For non-residents of the Pennine Hills of the North of England the term Moss in a place name refers to the glacially flattened boggy hill tops of the local fells. These are the quiet unpopulated moorland places beloved of bike riders, ramblers and squawky ginger game birds and the people who shoot them, unknown to the wider world until the helicopters of the global media filmed the Tour de France taking in a couple of these fells during it’s emotionally received two day northern excursion away from it’s continental comfort zone the weekend before last and probably forgotten by the same world as soon as the race crossed the Channel.

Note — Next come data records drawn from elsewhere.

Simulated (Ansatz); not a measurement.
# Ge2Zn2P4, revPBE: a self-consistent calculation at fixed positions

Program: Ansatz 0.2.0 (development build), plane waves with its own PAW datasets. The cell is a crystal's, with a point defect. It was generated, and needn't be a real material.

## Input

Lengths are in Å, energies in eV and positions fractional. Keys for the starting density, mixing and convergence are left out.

Sitting by the roadside on the moor waiting for the bike race that weekend and between nattering with other bike fans, taking photos of gorrillas on bianchis and pushing small children out of the way to grab the free Haribo I couldn’t help mentally wandering off up some of the other routes you can see from up there and in particular up this one which climbs high above the moor after talking a right turn as you climb out of the village, after the cattle grid but just before where a big arrow pointing to Paris remains chalked on the tarmac.
In someways the Moss would have made a more worthy Tour climb, being that little bit higher, that little bit steeper, and the road staying up high for longer. It would only have added a few kilometres to the route but it always seems to be viewed as the poor relation of its shorter neighbour, a bit of a backwater. Perhaps this is because it doesn’t function as the through route that the moor to the east is for normal traffic, perhaps because those few extra metres of height make a surprising difference to the amount of snow and ice on the road in winter, perhaps it’s just not sexy enough but the Moss just doesn’t get the appreciation it deserves, and that includes from me.
I am not a very frequent blog updater this time of year; summer is short and time outdoors precious and spent riding my bike rather than writing about riding it but it’s worth taking the time to give a mention to the backwaters and the bypassed, the unglamorous and the unclassified, the road less travelled because that’s a big part of what I at least ride for in the first place.